INTERVIEW: Hannah Kent, author of Burial Rites

Hannah Kent, author of Burial Rites is one of the many authors I'm looking forward to hearing speak at the Sydney Writers Festival this year.
Born in Adelaide in 1985, she travelled to Iceland on a Rotary Exchange as a teenager, and there heard the story of Agnes Magnúsdóttir, the last woman to be executed in Iceland. Hannah is the co-founder and deputy editor of Australian literary journal Kill Your Darlings, and is completing her PhD at Flinders University. In 2011 she won the inaugural Writing Australia Unpublished Manuscript Award. Burial Rites is her first novel.

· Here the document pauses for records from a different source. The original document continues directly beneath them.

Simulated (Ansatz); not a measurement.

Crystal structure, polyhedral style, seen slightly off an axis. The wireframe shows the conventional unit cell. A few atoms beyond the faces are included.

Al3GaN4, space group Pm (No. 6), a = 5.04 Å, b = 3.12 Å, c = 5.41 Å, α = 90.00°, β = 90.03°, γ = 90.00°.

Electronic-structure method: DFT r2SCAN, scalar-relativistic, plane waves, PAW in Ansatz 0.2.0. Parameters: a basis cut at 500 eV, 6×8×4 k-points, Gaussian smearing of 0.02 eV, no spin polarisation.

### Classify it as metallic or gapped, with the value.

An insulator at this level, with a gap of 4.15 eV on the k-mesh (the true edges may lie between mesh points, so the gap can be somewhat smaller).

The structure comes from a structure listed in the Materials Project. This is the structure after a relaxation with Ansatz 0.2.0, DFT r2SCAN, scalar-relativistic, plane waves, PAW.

Hannah is appearing at the following sessions:
• Historical Fact and Fiction
• People of Letters
• Stella Prize Trivia
• Love Letter to Iceland
Go to the Sydney Writer's Festival site for more information.
What is your latest novel all about?
Burial Rites is based on the true story of the last person to be executed in Iceland. Agnes Magnusdottir was a woman who was sentenced to be beheaded for her part in a gruesome double murder of two men, and the fire that was lit in an attempt to hide the evidence. My book, which is based on a great deal of research, imagines the last six months of her life, as she is held in custody on a farm in north Iceland.
Much of the novel explores Agnes's relationship with the family who is forced to live with her, and the young priest who is assigned to give her spiritual care. As the months go past, Agnes starts to tell her side of the story, and they realise that not everything is as they originally thought.

How did you get the first idea for it?
I first got the idea for Burial Rites when I was an exchange student in Iceland, over 10 years ago. I lived in the north of the country for twelve months, and during that time I frequently passed the site of Agnes's execution. Hearing snippets of the murder story filled me with curiosity, and when my desire to know more increased rather than abated when I returned to Australia, I decided to research the events and write a novel. I wrote Burial Rites to address what I saw as some pretty wild assumptions about this elusive convicted murderess; to try and find answers for my questions.
What do you love most about writing?
A hard question! I love so much about it. I love the research that goes into a book. I love the slow deliberation over what words to use and what order to put them in, so as to convey or suggest a very particular idea or feeling. I love the way it lets me inhabit other worlds and other lives. I love the fact that I can do it in my pyjamas. I love the feeling of connection it gives me - that through writing I can explore something bigger, more universal than myself.
What are the best 5 books you've read recently?
Another hard question. In the last two months I've read and loved Margo Lanagan's Tender Morsels, How to be a Good Wife by Emma Chapman, Stieg Larsson's The Girl Who Played With Fire (not a huge crime buff, but I loved this second novel in his Millenium series), Graeme Simsion's The Rosie Project, and Karl Ove Knausgaard's A Death in the Family.
What lies ahead of you in the next year?
I'm very fortunate in that I have quite a bit of travel coming up. I'm looking forward to travelling to the UK in August for the release of Burial Rites there, and later to the US for the Sept 10 release in North America. Other than that, I'm hoping to have some time to knuckle down to my next book.